Nairobi-Kisumu Metre Gauge Railway Reopens
Following the refurbishment of the dilapidated railway line from Nairobi to Kisumu, the Kisumu commuter train is back after more than 10 years after services were suspended. The train received overwhelming reception being fully booked for the 2021 December holiday season. The journey by train takes an approximate of 12hrs between Nairobi and Kisumu. In addition to the passenger coaches, the train has an additional coach that serves as a restaurant for the travelers. /Kenya Railways
The reopened Nairobi-Kisumu passenger railway has not only eased movement of people, but also opened the economies in western Kenya, with the planned connections to Uganda and Tanzania well on course.
The revived 266-kilometre line, which collapsed about 15 years ago, will also boost economic activities at the rehabilitated Kisumu port, besides revamping the trade within the East Africa Community, especially with the inclusion of the DR Congo as a member state. Mr Raila Odinga, the Africa Union Envoy for Infrastructure Development, opened the railway at Fort Ternan, near Kisumu. The revamped railway rekindled nostalgic memories of leisurely travel that provided one with breathtaking views of Kenya. The former Prime Minister posted on his Facebook page: “Nothing beats a nostalgic train ride than sharing it with one of my grandkids.”
The eagerly awaited service saw both Christmas Eve and December 26 return trips sold out, forcing the Kenya Railways to introduce an extra trip to meet the demand. The trips to Nairobi after December 31 were also fully booked. Since the bulk Kenya’s exports to Uganda and beyond pass through Port Bell and Jinja via the Kisumu, the former PM said: “We want the rail network to connect even with Musoma and Mwanza in Tanzania as well as Port Bell, Jinja and Kampala in Uganda.”
Some of the goods that Kenya will be exporting via the Kisumu port are food crops, spare parts, edible oils and fertiliser. Kenya Railways sees a huge potential for agricultural products using the meter gauge line with Naivasha as a transhipment centre of goods ferried by the SGR to be transferred to locomotives on the old line.
Nairobi Expressway
Aerial shot of part of the 27.1km elevated dual carriageway, Nairobi Expressway. The expressway is not only going to ease the traffic jam experienced along the busy highway but as well save man hours wasted in the congestion.
Nairobi’s perennial traffic jams will soon be alleviated, thanks to the partially elevated new 27-kilometre Expressway. Road snarl-ups in the metropolis are estimated to cost the country Ksh2 billion annually, or KShs50 million daily, in lost man hours. That high cost will significantly come down. The Expressway, as it is popularly known, will enhance Nairobi’s competitiveness as a regional hub for business and transport by decongesting the city and the Northern Transport Corridor.

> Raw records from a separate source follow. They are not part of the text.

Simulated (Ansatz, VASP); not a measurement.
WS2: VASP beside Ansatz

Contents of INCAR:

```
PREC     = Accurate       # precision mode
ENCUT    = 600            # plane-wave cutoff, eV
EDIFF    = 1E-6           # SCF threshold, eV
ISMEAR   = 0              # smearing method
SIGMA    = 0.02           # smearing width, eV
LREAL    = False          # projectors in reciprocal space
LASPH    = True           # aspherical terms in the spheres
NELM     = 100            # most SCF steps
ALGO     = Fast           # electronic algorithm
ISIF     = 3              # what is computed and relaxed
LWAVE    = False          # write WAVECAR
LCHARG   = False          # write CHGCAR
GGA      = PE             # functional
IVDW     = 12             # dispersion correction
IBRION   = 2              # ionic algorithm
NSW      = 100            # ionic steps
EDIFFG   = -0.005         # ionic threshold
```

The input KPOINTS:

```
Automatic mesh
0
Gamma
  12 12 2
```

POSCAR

For Ksh65 billion, Kenya is expecting to have a highway that will dramatically change the city’s skyline and ease traffic flow in and out of Nairobi, which will be a major milestone. While not part of the Big Four Agenda, it is a significant enabler of economic development in the capital, Nairobi. The four-lane dual carriageway runs along the median strips of Mombasa Road (starting at Mlolongo), Uhuru Highway and Waiyaki Way, terminating at James Gichuru Road. It is to be tolled and will have 10 interchanges at Mlolongo, SGR, JKIA, Eastern and Western bypasses, Haile-Selassie, Museum Hill in Westlands and James Gichuru Road.
It is part of the Government’s plan to ease traffic from Jomo Kenyatta International Airport that accesses Nairobi city centre. Also, traffic from central Nairobi is expected to be facilitated to reduce the number of departing passengers who miss their fights while stuck in road traffic on city streets.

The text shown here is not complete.